Fun with Redis and Translation Tables

One of the first projects I took on at POPSUGAR was adding Internationalization and Localization capabilities to the site. While the general approach and APIs for I18N/L10N are well known and widely available, there were still a couple of interesting challenges.

Since we forked the POPSUGAR CMS from an early version of the Drupal, it was fairly trivial to grab the locale module from the latest version, and backport it to the existing system. This added support for the GNU gettext import/export format along simple translation calls for text, plurals, counts, etc. The Drupal locale “source” schema used a simple storage module where the unique key was the original English text combined with an optional context string. The simplicity of that model means developers do not have to create or track ids for every unique text string in the code. The downside is that rows in the locale source table are easily orphaned whenever a text string is changed, with no automated mechanism to later discover them. While the wasted data storage and table growth rate are miniscule when compared to the rest of the system, there is still a need to export the complete source table for translation to a new language. Since human translators are used, it would preferable to not have them waste time on unused strings.

The first obvious solution is to include a “last accessed” column in the locale source table and update this whenever a text string is used. Unfortunately, that scales badly when a web server is generating millions of pages per day/hour/minute, all using the same strings. Avoiding SQL database access (not to mention writes vs. reads) is paramount to page generation performance, and the entire translation table is kept in memcache to avoid having to do any queries. Furthermore, some strings like “Next Slide” are used far more frequently than others, potentially requiring 100’s of updates to the same row when servicing a single web request.

My next thought was to store the last access time in a noSQL database and process the results in batch on a regular basis. We already had a generic Redis instance available for miscellaneous tasks and this turned out to be quite easy to implement. But once again, even sending messages to a Redis server takes time and I did not want to take that hit during page generation, nor send multiple messages for the same string from a single page. It occurred to me a simple solution this second problem was PHP’s register_shutdown_function() which allows you to specify a function to be called once the current PHP request has completed, but before the process “exits”, similar to a C++ object destructor. During the page generation, a simple key/value array is populated with the source table index pointing to a calling function with line number. This naturally becomes a unique list of table row pointers, which is then sent to the Redis server via Predis::hMSet() method, which updates or inserts each row in the array as a Redis key/value, thus de-deduping values from other page requests. This also allowed us to leverage Redis key expiration, such that deprecated source strings simply fall out of the dataset.

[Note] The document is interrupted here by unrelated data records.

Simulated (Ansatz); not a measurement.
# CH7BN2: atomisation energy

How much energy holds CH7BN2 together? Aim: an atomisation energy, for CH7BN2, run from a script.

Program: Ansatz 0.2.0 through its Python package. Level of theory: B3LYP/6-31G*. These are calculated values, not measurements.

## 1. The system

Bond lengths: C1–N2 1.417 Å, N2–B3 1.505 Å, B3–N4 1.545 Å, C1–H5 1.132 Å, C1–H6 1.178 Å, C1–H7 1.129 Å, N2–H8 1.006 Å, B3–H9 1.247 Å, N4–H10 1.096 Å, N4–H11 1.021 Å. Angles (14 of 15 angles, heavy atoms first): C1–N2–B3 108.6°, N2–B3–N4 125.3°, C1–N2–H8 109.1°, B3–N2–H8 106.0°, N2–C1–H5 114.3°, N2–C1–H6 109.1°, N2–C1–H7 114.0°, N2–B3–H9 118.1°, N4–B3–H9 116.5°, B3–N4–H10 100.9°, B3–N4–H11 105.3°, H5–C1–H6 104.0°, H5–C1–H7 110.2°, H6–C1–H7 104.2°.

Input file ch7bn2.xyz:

The next step was to build a batch script that collected all the unique keys from Redis every 2 weeks and then filtered the SQL table by items which weren’t found in Redis. These strings can be safely removed from source locale table, since they aren’t actually being used by the web server. With roughly 60MM unique visitors per month, we were fairly confident all the locale sources were being used, and the cost of a false negative is extremely small since the Drupal module will just recreate that row in the table. Furthermore, by including the calling function and line number of each translation, we are able to verify the string has changed as well as find simple programming errors where someone attempted to translate editorial content rather than user interface.

There are certainly more elegant solutions that could have been developed, perhaps moving the entire localization table into a noSQL database and leveraging key expiration. That of course would require re-writing all the existing Drupal admin and API interfaces to work with that data storage mechanism. Like many other media companies, we have limited resources and when applying them to a problem, we need to insure the ROI is greater than the effort applied. A complete rewrite of the Drupal localization module wouldn’t be justified for our use case.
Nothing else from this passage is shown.